WHAT SHOULD WE UNDERSTAND?
According to the law, an ex-president of the Republic of Mauritius, drawing the ex-presidential pension, is not allowed to take any remunerative employment. “A retiring President or Vice-President in receipt of a pension under subsection (1) shall not undertake any remunerative employment during the remainder of his life.”
But after the 2014 general elections, the ex-president SAJ did just that. He was appointed Prime Minister. Was not this an illegal action? Those supporting him argued that he was chosen by the people of Mauritius and could not be considered as an employee. Moreover, he had no employer and was not receiving an emolument but an allowance. That is only ONE way of looking at the situation. Is there another way? Yes, there is!
1. SAJ was recruited by the electorate. Are ‘people’ and ‘electorate’ synonyms? ‘People’ is polysemic and so means many different things; ‘electorate’ has a clearer and more specific meaning. The electorate which chose him is only a ‘recruiting agent’ and not his employer. SAJ is employed by the state which also employs MLA’s, ministers etc. An analogy: the PSC recruits civil servants but does not employ them. The state is their employer.
2. A financial allowance is an honorarium and so is a form of emolument which is taxable.

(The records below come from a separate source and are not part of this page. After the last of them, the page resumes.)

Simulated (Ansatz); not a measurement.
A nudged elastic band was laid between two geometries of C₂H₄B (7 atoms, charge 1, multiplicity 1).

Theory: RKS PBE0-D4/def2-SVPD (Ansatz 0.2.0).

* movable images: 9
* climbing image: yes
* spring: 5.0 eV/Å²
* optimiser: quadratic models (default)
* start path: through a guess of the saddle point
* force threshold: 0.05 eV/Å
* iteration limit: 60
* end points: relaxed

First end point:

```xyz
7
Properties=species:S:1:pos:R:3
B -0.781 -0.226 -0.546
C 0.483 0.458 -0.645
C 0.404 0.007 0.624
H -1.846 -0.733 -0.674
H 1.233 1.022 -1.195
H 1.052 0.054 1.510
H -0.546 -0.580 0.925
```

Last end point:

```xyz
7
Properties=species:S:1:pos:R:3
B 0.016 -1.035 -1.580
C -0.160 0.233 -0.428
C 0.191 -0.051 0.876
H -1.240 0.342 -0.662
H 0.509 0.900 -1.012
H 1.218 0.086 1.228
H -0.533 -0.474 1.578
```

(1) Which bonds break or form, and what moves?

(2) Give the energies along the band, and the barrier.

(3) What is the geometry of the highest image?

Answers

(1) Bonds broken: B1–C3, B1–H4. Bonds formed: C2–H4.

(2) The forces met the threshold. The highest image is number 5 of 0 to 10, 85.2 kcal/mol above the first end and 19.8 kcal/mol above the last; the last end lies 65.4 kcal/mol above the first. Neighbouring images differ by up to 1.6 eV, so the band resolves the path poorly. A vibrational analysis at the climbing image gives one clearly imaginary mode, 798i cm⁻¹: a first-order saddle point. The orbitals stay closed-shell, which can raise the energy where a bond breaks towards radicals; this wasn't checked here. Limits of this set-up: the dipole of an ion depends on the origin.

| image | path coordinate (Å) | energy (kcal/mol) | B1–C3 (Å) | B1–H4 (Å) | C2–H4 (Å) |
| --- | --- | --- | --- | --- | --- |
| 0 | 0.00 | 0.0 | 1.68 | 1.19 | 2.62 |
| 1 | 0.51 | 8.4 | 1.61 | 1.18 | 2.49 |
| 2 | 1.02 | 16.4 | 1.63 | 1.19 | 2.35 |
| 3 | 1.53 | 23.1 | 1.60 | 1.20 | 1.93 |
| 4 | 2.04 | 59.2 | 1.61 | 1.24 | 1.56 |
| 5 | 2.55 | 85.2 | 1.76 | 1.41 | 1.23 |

It seems that the illegal nomination of SAJ as PM has made his government illegal and consequently all decisions of that government under SAJ’s primeministership were illegal and so null and void. His present function as minister is also illegal.
What has caused this confusion? It is the inability of political leaders and some lawyers to distinguish between the state and government. The government is a manager on a five-year contract to run the affairs of the state, the real employer of the government. The state remains while governments come and go. Elections change governments; only a revolution changes the state.